Ok, the time for the next financial update – what progress has been made towards achieving Early Retirement?
Thankfully, November was as good as October, when it comes to recovering after a horrible month of September. Now it does look like we are making the progress (which we did every month but the market losses masked that progress).
The gap to close shows what we need to accomplish by May 2023 to be able to retire early. In November we “gained” $141K, which made the cumulative impact of $238K, with $285K to go… I am getting more confident that we will be fine comes April of next year!
Mortgage
This is the largest item in the table above. We want to retire without any debt, and the vacation house mortgage is the last debt item we have.
As of July 2021, we had $315,827 in principal due to the bank. In November we contributed $3.8K towards closing the gap. I continue saving money as cash instead of paying extra mortgage (for now) to build enough emergency funds to cover us through 1.5 years since the market is currently in the current state.
Cumulatively, since July 2021 we reduced the mortgage gap by $147K, 46% of the gap. Since we have less than a year to go before we pull the plug, the question is – are we going to meet this goal by April 2023 (we shifted our retirement date by a month, by the way)? At this point I would like to build up a stronger cash reserve than pay out the mortgage (which is at 2.5% right now). If some time in the next year or two the stock markets soars, I would be happy to pay it out with the appreciated stocks. As of now, that’s not such a high priority for me.
Post-tax accounts
Post-Tax accounts include cash and stock we own in our Brokerage Fidelity accounts. They also include the value of contributions I am making towards ESPP purchases.
In November, the value of our post-tax accounts increased by $42.5K, driven by the market performance, In addition to standard small contributions towards ESPP purchases (which will happen on April 1st). Now it’s mostly driven by market, so hoping that the stock prices will cooperate when we decide the sell them (for the first year of retirement, I am piling some cash, so that I don’t have to sell stocks while in recession, which may happen during 2023)
Pre-tax accounts
Pre-tax accounts include 401K plans with our current employers and Traditional IRAs.

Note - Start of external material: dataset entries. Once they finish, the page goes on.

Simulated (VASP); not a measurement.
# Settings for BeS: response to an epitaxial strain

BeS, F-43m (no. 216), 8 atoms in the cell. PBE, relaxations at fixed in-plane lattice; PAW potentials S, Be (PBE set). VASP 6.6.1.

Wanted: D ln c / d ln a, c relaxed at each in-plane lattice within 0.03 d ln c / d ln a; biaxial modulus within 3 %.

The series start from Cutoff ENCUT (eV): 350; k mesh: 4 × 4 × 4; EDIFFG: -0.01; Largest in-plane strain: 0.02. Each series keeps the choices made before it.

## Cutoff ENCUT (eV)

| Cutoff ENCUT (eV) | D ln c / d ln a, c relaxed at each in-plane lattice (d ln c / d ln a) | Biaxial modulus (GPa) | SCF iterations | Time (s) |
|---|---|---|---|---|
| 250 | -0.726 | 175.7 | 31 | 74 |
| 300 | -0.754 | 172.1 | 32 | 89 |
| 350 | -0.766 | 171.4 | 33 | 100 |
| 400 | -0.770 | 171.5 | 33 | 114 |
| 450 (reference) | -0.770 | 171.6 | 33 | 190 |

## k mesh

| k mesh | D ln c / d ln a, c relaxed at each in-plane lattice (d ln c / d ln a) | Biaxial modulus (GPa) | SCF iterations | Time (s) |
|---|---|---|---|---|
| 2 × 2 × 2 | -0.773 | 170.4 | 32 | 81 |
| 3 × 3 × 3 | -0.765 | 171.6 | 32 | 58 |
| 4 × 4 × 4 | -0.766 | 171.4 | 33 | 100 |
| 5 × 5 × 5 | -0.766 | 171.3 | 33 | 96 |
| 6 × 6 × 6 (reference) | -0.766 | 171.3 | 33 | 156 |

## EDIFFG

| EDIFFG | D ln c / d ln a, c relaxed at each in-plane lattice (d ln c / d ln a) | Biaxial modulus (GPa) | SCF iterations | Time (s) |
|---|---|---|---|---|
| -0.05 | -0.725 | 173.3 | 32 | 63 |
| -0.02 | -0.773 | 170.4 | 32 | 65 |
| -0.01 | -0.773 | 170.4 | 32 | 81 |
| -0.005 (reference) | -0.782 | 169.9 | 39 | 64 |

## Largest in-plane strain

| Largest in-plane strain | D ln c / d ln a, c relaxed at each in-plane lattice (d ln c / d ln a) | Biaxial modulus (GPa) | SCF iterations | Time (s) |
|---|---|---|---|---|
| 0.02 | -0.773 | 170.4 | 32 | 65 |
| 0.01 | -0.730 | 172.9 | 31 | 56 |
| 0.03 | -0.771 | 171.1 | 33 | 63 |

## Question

In November, the value of our pre-tax accounts have increased by $94.5K, making the situation better but still not offsetting the paper losses YTD. On the other hand, I am not so worried about theoretical losses in the pre-tax accounts – we won’t be able to use these money for at least five years, which means I am very certain by the time we get to use that money, there will be a significant growth in those accounts. Without those paper losses in the retirement accounts, we are at 60% of gap closure. The next month’s bonus should make a good dent in the remaining gap.
Conclusion
In summary, the market rollercoaster continues. September was the worst, October and November provided some hope. Let’s see what the remaining months look like, we have about five months to go. We continue contributing to our pre- and post-tax accounts, but with the main focus on building cash reserve with the only stock purchases through the tax savings and discount programs, such as 401K contributions and ESPP purchases… I am positive that we’ll be in a good place closer to the retirement date!